« NetWorker Goes Virtual | Main | DL3D Adds OST Support »

March 03, 2009


Feed You can follow this conversation by subscribing to the comment feed for this post.


Hi Scott,

Would you mind clarifying something? Using your figures, if the 4406 took in 64TB in 8 hours, can only dedupe 48TB in 24 hours, what happens to the remaining data thats not deduped?

Or is that not a real scenario, since the dedupe engine would eventually catch up on the following days (unless a customer has an unreal change rate of 100%)

Scott Waterhouse

A DL4406 can do 8 TB/hr or 64 TB in 8 hours.

The deduplication engines can do 3 TB/hr, or 48 TB in 16 hours.

Two scenarios could happen:

1) You could let the deduplication process catch up during the next 8 hour backup window. 3 TB/hr over 24 hours means we can deduplicate 72 TB in 24 hours. (Truthfully, that will impact your backup window to a small degree in the sense that if a DL4406 is both ingesting data and migrating it through the deduplication engine, this will slow down ingest by a small amount.)

2) If I picked a backup window of 6 and a half hours, then I could back up 52 TB and deduplicate 52.5 TB, with absolutely no overlap in the processes.

I picked the 8 hour window to illustrate the point that if you really want to get a lot of data "committed" to your backup target, a DL4406 lets you do that and then deduplicate at a more leisurely pace in a way that doesn't impair your ability to meet your backup window.

Craig Frasa


When you reference an onboard media server are you talking about running a product like Gresham Distributape or TSM Media manager?


Scott Waterhouse


In this case I was thinking specifically of a NetBackup Media Server or a NetWorker Storage Node. The Gresham idea is an interesting one (not currently supported and I suspect that has to do with how much demand there is for it); the TSM also makes sense--however I don't think IBM has any enthusiasm at all for the idea of running TSM code on an EMC device.

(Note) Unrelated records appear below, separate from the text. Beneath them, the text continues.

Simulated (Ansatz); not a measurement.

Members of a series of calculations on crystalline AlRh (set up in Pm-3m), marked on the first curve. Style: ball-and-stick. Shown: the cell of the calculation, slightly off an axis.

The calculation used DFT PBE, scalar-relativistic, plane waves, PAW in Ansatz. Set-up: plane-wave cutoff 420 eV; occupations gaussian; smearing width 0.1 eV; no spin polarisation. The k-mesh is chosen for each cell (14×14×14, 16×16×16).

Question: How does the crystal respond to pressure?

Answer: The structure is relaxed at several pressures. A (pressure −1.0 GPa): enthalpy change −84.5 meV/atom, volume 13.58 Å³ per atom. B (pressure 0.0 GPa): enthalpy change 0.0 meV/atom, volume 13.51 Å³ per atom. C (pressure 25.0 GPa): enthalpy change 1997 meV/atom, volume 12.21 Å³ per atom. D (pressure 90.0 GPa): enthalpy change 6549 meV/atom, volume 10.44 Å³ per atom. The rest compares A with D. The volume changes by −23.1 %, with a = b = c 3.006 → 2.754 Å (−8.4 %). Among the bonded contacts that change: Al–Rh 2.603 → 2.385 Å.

In a well managed backup environment, a backup admin will attempt to normalize the backup workload. For example, this means not doing all his Full Backups on one particular day, but implementing a rolling full backup strategy. Hopefully he ends up with a fairly steady daily workload without many peaks and valleys.

How this relates to the 3D4000, is that you really can't size these based upon the front end ingestion, but the back end, otherwise you end up filling up the front end faster than you can destage to the de-dedupe on the back-end and you run out of disk space.

I also think it's foolish to size based upon the ability to de-dupe on a 24hr window... at least I don't see how you can do that and maintain the same performance numbers .. something has to give if you're hammering the disk from the front end while trying to dedupe it. It's a safe bet that they're going to step on each other's toes and at least and will block each other to some extent.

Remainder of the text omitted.